- The paper proposes an end-to-end fused GPU kernel that integrates FFT, GEMM, and iFFT, reducing kernel launches and global memory overhead.
- The method utilizes shared memory swizzling and in-kernel FFT pruning to eliminate redundant computations, achieving up to 67.5% computational reduction.
- Performance benchmarks on NVIDIA A100 show up to 250% speedup in 1D and significant gains in 2D FNOs, enabling efficient large-scale PDE surrogate modeling.

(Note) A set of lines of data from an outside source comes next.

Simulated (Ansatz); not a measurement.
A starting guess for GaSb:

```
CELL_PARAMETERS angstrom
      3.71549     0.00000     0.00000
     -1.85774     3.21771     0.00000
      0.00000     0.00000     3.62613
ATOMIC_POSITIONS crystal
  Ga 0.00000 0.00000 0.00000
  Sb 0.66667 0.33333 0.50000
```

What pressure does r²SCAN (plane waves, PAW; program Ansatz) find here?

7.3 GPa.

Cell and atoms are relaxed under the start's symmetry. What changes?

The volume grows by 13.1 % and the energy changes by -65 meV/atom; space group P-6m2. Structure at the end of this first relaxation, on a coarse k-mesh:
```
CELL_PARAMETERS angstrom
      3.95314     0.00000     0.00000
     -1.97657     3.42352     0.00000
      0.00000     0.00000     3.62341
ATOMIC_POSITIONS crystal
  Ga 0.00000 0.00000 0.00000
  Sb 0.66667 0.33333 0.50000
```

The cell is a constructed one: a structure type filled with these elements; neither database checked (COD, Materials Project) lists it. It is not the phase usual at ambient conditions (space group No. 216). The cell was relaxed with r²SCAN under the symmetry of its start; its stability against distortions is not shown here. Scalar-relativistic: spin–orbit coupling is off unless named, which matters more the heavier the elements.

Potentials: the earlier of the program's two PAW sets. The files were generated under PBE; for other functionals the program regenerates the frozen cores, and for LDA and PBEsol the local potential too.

TurboFNO: Fused FFT-GEMM-iFFT GPU Kernels for Fourier Neural Operators
Introduction
The paper "TurboFNO: High-Performance Fourier Neural Operator with Fused FFT-GEMM-iFFT on GPU" (2504.11681) addresses substantial inefficiencies in existing Fourier Neural Operator (FNO) implementations on GPUs. FNOs are central to PDE surrogate modeling and scientific machine learning, leveraging the spectral domain via the Fast Fourier Transform (FFT) followed by channelwise linear layers (GEMM) and then projecting back to the spatial domain via inverse FFT (iFFT). Standard FNO stacks in frameworks like PyTorch incur severe performance bottlenecks due to multiple kernel launches, redundant global memory transactions, and the lack of architectural optimizations in black-box libraries such as cuFFT and cuBLAS.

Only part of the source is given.